I did something recently that is terribly annoying. I started exercising. Again. My inability to consistently exercise is a source of great frustration to me. I’m the classic example of a yo-yo exerciser. I do it, feel amazing, get lazy, slowly fade out, and then gain 25 pounds and feel miserable. Then I repeat the process. Sound familiar?
When I find myself at the place of starting over again, I feel trapped. I find myself wanting to get healthy but comparing my current condition with those at the top of the physical pinnacle. I look at friends who do Cross Fit or those posting about their “incredible 40-mile bike ride” and then find myself not wanting to even move from the couch at all. Let’s be honest. I get winded walking up the stairs! So how in the world will I ever get back in shape in like those superheroes I see all around me!?
The problem, of course, is my aiming point. I have raised the standard so high that it keeps me from ever starting where I am. Exercising seems so impossible in these moments and I feel anything but optimistic in the beginning. But optimism is exactly what we need to start and win. (I wrote about why that’s true here).
So how can we keep ourselves from this self-sabotaging trap and get started exercising again even when we don’t feel like it? Here’s what I suggest.
Lower the Bar
Self-sabotaging happens at an early age. I see it happen with my children when we watch the show, Little Big Shots, as a family. While it is amazing to watch these young people be world-class in some of their endeavors at such a young age, it causes our girls to consistently say things like, “I’d never be able to do something like that!”
The trap is so subtle.
When we look at people who have worked incredibly hard to get where they’re at we can incorrectly assume that they’ve always been there or that they somehow started out that way on day one.
But it’s just not true.
People who are at the top (in most cases) got there through a lot of sweat, hard work, and perseverance. They have raised the standard. But they didn’t raise it on day one.
This is the exciting and encouraging news for you and me today.
Just as those who we emulate and aspire to be like didn’t get there overnight, neither will we. But, like them, we can make it to the top and reach our goals if we’ll free ourselves from the self-sabotaging trap and simply start where we are.
Here’s what I suggest you do if you want to start exercising again but simply don’t feel like it. This may be, in fact, the #1 key to your success:
Lower the Bar!
When you are first starting out on your health journey, you have to make success achievable. We hear things like this all of the time:
“Shoot for the moon!”
“The sky is the limit!”
“What’s your big, hairy, audacious goal?”
There’s a place for that. But that bar is set so high that many people never take the first step towards achieving it. In fact, when it comes to exercising, they don’t take any steps at all! And that is the point.

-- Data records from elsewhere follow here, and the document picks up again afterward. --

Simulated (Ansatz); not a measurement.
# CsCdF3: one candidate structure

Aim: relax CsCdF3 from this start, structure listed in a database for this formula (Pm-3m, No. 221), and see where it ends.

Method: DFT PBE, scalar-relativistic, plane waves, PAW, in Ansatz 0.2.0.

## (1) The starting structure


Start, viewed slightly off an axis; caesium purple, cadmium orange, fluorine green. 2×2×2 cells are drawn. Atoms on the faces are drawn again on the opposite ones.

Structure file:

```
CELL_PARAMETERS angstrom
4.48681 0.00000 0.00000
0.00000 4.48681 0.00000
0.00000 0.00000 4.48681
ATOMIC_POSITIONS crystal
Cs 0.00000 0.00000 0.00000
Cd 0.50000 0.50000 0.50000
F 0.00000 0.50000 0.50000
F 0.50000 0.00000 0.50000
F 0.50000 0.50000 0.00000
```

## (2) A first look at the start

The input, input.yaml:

Don’t misunderstand. These statements will be absolutely correct for some people. Some personality types need that to get moving. But I believe that these statements (and ones just like it) can actually prevent many people from ever starting at all.
Instead, I contend that some of us need to make our first goal ultra-achievable. Lower the bar so far that it causes you to say, “Gosh, I know I could that!” It is this lowering of the bar that actually helps many people raise their standards and see more results.
How I Got Exercising Again
Let me give a quick example in my own life.
I told you earlier that I started exercising again. I had options.
I could sign up for a marathon. I could join a Cross Fit gym. I could buy a 3-month membership at our local fitness spot. Or I could do what I chose to do: walk 10 minutes, do 10 push-ups, and do 10 sit-ups.
Guess which option I chose?
You got it! The lowest bar possible. But guess what I immediately felt:
Ambitious to do more.
Isn’t that interesting? In years past, I may have raised the bar so high that I wouldn’t have felt any of those things. Instead, I’d feel frustrated, weak, defeated, etc. By lowering the bar, however, I effectively raised my results and I will eventually choose to (and feel like I want to) do more.